Backdoors Stuck At The Frontdoor: Multi-Agent Backdoor Attacks That Backfire
This work addresses security concerns in practical collaborative learning environments, suggesting that current backdoor defense research may need re-evaluation, though it appears incremental in analyzing existing attack scenarios.
The paper tackles the problem of multi-agent backdoor attacks in collaborative learning, finding that when multiple attackers attempt to poison a model simultaneously, they often achieve a low collective attack success rate, with equilibrium rates at the lower bound across various configurations.

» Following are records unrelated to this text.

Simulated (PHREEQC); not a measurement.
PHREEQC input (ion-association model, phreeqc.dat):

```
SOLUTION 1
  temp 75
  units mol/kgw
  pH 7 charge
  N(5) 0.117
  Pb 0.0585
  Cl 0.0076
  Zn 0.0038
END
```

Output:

Malicious agents in collaborative learning and outsourced data collection threaten the training of clean models. Backdoor attacks, where an attacker poisons a model during training to successfully achieve targeted misclassification, are a major concern to train-time robustness. In this paper, we investigate a multi-agent backdoor attack scenario, where multiple attackers attempt to backdoor a victim model simultaneously. A consistent backfiring phenomenon is observed across a wide range of games, where agents suffer from a low collective attack success rate. We examine different modes of backdoor attack configurations, non-cooperation / cooperation, joint distribution shifts, and game setups to return an equilibrium attack success rate at the lower bound. The results motivate the re-evaluation of backdoor defense research for practical environments.